2btube: Platform Services And Financial Tools For Spanish-Speaking Creators

The Spanish-speaking digital content market represents 600 million potential viewers across multiple countries, yet when 2btube launched in 2014, this massive audience remained largely underserved by professional creator services.

“We are professionalizing the ecosystem of content creators and focusing on generating views, engagement, and conversion around digital audiences,” says 2btube co-founder and CEO Fabienne Fourquet, who brings experience from traditional media giants like A&E Television Networks and Canal Plus.

What made the Spanish-speaking markets particularly attractive was the natural crossover between audiences across countries. “In terms of Spain and Latin America, there is quite a bit of crossover in terms of the creators because the audiences usually prefer to consume content in Spanish, even if it’s a different Spanish than that of their countries,” she notes. This linguistic commonality, combined with high mobile usage, presented a clear business opportunity that traditional media had not addressed.

Today, 2btube operates at the intersection of content creation, platform optimization, and brand strategy, with offices in Madrid, Miami, Mexico City, and Quito. The company has established itself as a key partner for creators, media companies, and brands navigating the creator economy in Spanish-speaking markets.

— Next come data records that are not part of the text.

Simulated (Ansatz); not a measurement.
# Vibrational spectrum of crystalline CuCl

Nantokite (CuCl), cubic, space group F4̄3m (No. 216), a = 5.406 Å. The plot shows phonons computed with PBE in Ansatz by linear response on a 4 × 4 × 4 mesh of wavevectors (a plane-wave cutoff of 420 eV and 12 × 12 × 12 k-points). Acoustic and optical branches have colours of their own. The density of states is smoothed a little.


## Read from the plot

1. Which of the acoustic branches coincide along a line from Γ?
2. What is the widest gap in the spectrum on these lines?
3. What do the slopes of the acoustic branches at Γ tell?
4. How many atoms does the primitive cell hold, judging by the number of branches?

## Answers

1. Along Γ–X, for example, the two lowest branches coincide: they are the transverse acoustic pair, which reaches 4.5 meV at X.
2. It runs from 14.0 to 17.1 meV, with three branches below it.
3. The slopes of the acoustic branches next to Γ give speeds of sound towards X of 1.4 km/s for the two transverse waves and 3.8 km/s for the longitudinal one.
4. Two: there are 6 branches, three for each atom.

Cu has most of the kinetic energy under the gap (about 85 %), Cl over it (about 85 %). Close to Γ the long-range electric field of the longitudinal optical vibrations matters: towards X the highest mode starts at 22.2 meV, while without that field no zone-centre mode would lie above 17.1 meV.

2btube: Platform Services And Financial Tools For Spanish-Speaking Creators

2btube team

Platform Partnerships as a Core Strength

2btube’s key advantage in the digital media field comes from its established relationships with major platforms. “We have the luxury to be platform partners with all the main ones and have been for years,” Fabienne says.

The company maintains partnerships with YouTube, Meta, TikTok, Spotify, Pinterest, and Snapchat, enabling it to offer a wide range of services across the digital ecosystem. These platform connections are central to 2btube’s service offerings.

“Half of the team is YouTube-certified,” Fabienne notes, highlighting the company’s technical expertise. These certifications and partnerships enable 2btube to help clients drive extra revenue on YouTube, monetize content on Facebook and Instagram, bring brands to TikTok and TikTok Shop, and create shows for Snapchat.

With approximately 80 employees across its four offices, 2btube manages around 700 channels in its network, with an average of half a million subscribers per channel. Collectively, these channels generate 4.5 billion views per month, demonstrating the company’s reach in the digital content market.

Technical Solutions for Creator Success

While many agencies focus solely on talent representation or brand deals, 2btube has developed technical solutions to directly tackle the practical obstacles that can prevent Spanish-speaking creators from reaching their full potential.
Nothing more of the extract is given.